Philip Kosloski graduated from the University of Saint Thomas in Minnesota with a Bachelor’s in Philosophy and Catholic Studies and completed his Master of Arts degree in Theology with the Augustine Institute. He is a writer and author of In the Footsteps of a Saint: John Paul II’s Visit to Wisconsin. He blogs at philipkosloski.com and writes to help all Catholics master the art of prayer by conquering the practical obstacles that prevent a fruitful relationship with Christ.
Personally I have had to discern God’s will many times over the years. At first I had to make the big decision of what to do after high school. In the last two years before I graduated, I had a deep conversion and sincerely wanted to do God’s will. At first I thought I was called to enter college and then get married. While praying, I didn’t have a lot of peace about the situation, but I really liked this girl that I was dating. I didn’t want to give it all up, so I persisted and applied to a local university.
Then circumstances changed during the last semester of my senior year and we had to end the relationship. I wasn’t sure what I was supposed to do, but I had a sneaking suspicion that I needed to enter seminary to study to become a priest. So, I returned to prayer and spent most of my free time in front of the tabernacle at a local church. At the time I had been developing an affection for Saint Thérèse of Lisieux and decided to pray her famous “Rose Novena.” Lo and behold, on the ninth day I entered the local church and there was a single red rose at the foot of the altar. It was not in a vase and was simply propped up against the altar….a very strange place for a single rose! I took it as a sign that I needed to apply to seminary.
I entered seminary that year and spent the next three years growing in my faith. I treasure those three years and am eternally thankful for them. However, in my third year I felt a calling to explore the religious life. I took it to prayer and visited a few religious monasteries. I felt a lot of peace at one in particular and decided to apply to enter. I was accepted and then discontinued my seminary studies. Shortly after that decision, I felt great agony and unrest, yet I persisted and ignored my feelings. In that same summer before I was to enter this particular religious monastery, there were a series of events that led me to return to prayer and discern a call to married life.

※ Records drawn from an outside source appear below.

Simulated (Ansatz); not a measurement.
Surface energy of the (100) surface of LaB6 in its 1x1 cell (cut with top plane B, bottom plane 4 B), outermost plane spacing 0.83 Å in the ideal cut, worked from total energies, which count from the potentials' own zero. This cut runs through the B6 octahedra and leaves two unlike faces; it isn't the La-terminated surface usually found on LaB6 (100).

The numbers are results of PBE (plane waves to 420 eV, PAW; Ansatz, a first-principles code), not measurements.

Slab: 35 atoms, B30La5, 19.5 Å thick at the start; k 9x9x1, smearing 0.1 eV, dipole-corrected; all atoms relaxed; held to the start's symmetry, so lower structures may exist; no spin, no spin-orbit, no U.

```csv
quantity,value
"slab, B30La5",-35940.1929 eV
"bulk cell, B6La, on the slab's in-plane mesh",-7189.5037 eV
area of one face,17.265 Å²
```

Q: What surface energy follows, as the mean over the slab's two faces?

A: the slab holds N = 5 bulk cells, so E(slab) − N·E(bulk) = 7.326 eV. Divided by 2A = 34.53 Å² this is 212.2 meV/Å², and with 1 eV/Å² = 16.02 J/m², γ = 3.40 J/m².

I felt at peace with the decision and returned to college to finish my senior year instead of entering the monastery. I then got married the summer after graduating from college and soon after had to discern where to live and what job to take. As of our wedding day, I was unemployed and my wife had a low-paying job at a local Catholic high school. However, I remained optimistic and placed my trust in God. Soon after we were married, my pastor stopped me after Mass one day and offered me a job. I took it and have been working there for the past 6 years.
Since then, we have moved twice and have had four children. For each decision we were united in prayer and felt at peace, knowing that we were doing God’s will. It may not have been an easy decision and sometimes great suffering accompanied it, but we always had an interior peace that confirmed we were following the will of God.
I learned along the way that peace is a hallmark of God’s activity and that following God’s will means abiding in His peace. Satan, on the other hand, seeks to divide and conquer and in the process he creates great confusion in our life. His mission is to disturb us and to create disorder. Father Jacques Philippe in his short book, Searching for and Maintaining Peace: A Small Treatise on Peace of Heart, highlights this reality when he writes,
“In effect, one of the most common strategies of the devil in his efforts to distance us from God and to slow our spiritual progress is to attempt to cause the loss of our interior peace. Here is what Dom Lorenzo Scupoli…who was highly esteemed by Saint Francis de Sales, said: ‘The devil does his utmost to banish peace from one’s heart, because he knows that God abides in peace and it is in peace that He accomplishes great things.’”
The key here is to always test the decision and to see if it creates peace or anxiety in our hearts. This is a vital part of discerning God’s will every day, especially when it comes to discerning our vocation in life. Our God is a God of peace.